Being a Student Again Myself, at The Joiner Institute

One night last week, when I wanted to go for a walk, my husband asked, “Have you finished your homework?” I hadn’t. I sat back down at my computer.

For many years I’ve wanted to attend the annual writers’ workshop at UMass Boston, at the Joiner Institute for the Study of War and Social Consequences. That title encompasses intense and formative experiences in my life. I’ve wanted to meet the other people gathered there, and wanted to see what I would write within that influence.

Always, though, the first week of the workshop has overlapped with the teachers’ last week at my school–the week we met to debrief the year ended, and cleaned up our classrooms, and began to plan the year ahead.

This year, my year to think it over, is different. And man oh man have I been living up to that title.

A few things I’ve learned so far, in no particular order:

  • How to get to UMass Boston on the Red Line and shuttle bus. I already knew how to take the commuter rail from Southboro to South Station, thanks in part to field trip adventures with students. (I’ve found another reason to be glad about my new senior status: a Senior Charlie Card that gives me a dramatic discount on travel by T and commuter rail.)
  • That the art of collage was born out of fragmented cultural and political experience–and some ways to think about applying a collage process to the writing of poetry.
  • That there are two dozen ways, in Vietnamese, to talk about I and you–and that the speaker’s or writer’s choice conveys information about age and gender which can go otherwise unstated.
Vietnamese writers cropped

The field trip comes to us: Nguyen Ba Chung, second from the left, a research associate at the Joiner Institute, director of the Rockefeller Residency Program, and coordinator of the center’s cultural exchanges with Vietnam, facilitated a panel of visiting Vietnamese writers.

  • That the Vietnam veterans who began the Joiner Center writing workshop 27 years ago have found some peace of their own by reaching out for reconciliation with Vietnamese, leading to the translation of Vietnamese poems and stories into English.
  • That those same Vietnam vets, and others, now feel a special mission to reach out to more recent vets from the Gulf War and Iraq and Afghanistan. The writing and comments and songs of all those vets, all ages, have been my best help for my own mission–partly because I am so moved by their courage in facing their darkest and most perplexing shadows.Richard in his uniform edit

And what’s my mission? I came to the workshop wanting to write about my father’s experiences in World War II, including being captured and held as a prisoner of war in Germany. I’ve wanted to write also about the impacts of those experiences on both my father’s life and our life as a family.  My childhood began only a few years after my father’s  war ended. He barely talked about it, but it was there in every moment. The phrase “war and social consequences” has very personal meaning for me.

Facing that challenging material, I have to work hard not to close down or slide away–and that turns out to be true even with all the support in the workshop’s environment, from generous peers and amazing teachers.
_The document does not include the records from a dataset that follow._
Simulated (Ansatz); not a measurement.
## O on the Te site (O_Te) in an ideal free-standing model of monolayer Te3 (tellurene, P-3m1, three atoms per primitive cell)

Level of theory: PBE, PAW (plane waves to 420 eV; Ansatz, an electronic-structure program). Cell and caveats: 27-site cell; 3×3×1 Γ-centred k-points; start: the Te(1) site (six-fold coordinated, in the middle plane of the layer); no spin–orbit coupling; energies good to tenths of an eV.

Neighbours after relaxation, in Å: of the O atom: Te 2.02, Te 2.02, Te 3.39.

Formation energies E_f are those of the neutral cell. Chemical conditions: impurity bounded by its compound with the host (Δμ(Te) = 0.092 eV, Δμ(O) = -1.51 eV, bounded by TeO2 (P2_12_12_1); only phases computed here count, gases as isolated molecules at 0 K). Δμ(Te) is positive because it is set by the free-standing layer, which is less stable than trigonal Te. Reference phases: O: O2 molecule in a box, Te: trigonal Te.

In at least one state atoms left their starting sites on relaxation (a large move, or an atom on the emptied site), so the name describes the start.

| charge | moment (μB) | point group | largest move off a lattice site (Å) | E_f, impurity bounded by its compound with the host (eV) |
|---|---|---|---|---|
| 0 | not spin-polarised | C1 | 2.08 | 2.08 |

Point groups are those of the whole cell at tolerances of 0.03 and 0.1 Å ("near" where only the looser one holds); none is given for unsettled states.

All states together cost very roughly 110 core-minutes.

Still, some seeds have been sown, and in my poetry life I tend to count on a long growing season. I’ve written some drafts of new poems, and worked again on poems still in a years-long process of revision. I have a list of approaches to try, and quick notes on possible personal starting points, from a workshop with the poet Martha Collins. Like every other participant with whom I’ve spoken, I am profoundly grateful for the safety of the writing environment the Joiner Institute provides. I keep taking apart the word encouraged, to be its first meaning. I am given courage by my mentors and fellow students–including those who are roughly a third of my age.

And yes, we have homework. My small group workshop leader, Fred Marchant, whose poetry I’ve been reading for years, and whom I knew already to be extraordinarily kind, proves to be also both mischievous and wise, in ways that sneak up on me again and again. He also states in no uncertain terms his expectation of new work–at least one recent or brand new poem, every class meeting. So I have written drafts of eight new poems and one co-translation in the past week–an unheard-of rate for me.

Some links to my teaching life:

Thanks to Marjorie Weed, I myself have made collage art–not sentimental collections of kitties, but art in which the individual elements are fully repurposed into a new composition with its own meaning. Fred Marchant says, “Consider the liberation you can find in fragments!” and I hear an echo of Mrs. Weed saying to her whole roomful of students, young and older, “Trust in happy accidents!”

(Meanwhile, I remember myself as an earnest and obedient seven year old, who didn’t have Touchstone Community School to help her take herself lightly and fly. I conclude that she is lucky to have grown up, and has followed some fortunate paths.)

Hooray for public transportation! Have I written about our work with that theme? I’m not sure. This is post number 49–and I still haven’t found a good way to index my own output.

I’ve been getting to know a Chinese-American fellow participant. We’ve been sitting near each other, both of us gravitating toward the front of the room in presentations. (In my case that helps me focus on the main show, instead of all that other fascinating stuff going on in the room. After all, I’m used to looking at students, not at a teacher!) In our conversation on Wednesday, Judy told me that her father moved to this country when he was only 12, and that he is one of the speakers in the oral history available at Ellis Island, one of the voices heard by lifting up phones in my favorite exhibit. Actual shivers fizzed down my spine, as I remembered the rapt look on the faces of kids listening to those taped voices.

Circles coming round.

Recently a dear friend asked, “Is it really going to be just a year to think it over?” I know that the post previous to this one may have sounded like I was signing off.  In fact, though, I still have a list of things I want to write about: transportation, projects time, the miracle of parent volunteers, a few more. So no; there’s at least a little more to come. Who makes these rules that say you have to obey your own title?

For right now, though, I’m not thinking about being a teacher. I’m feeling incredibly lucky to be, yet again, at my thrillingly advanced age, with so much to think about, a student.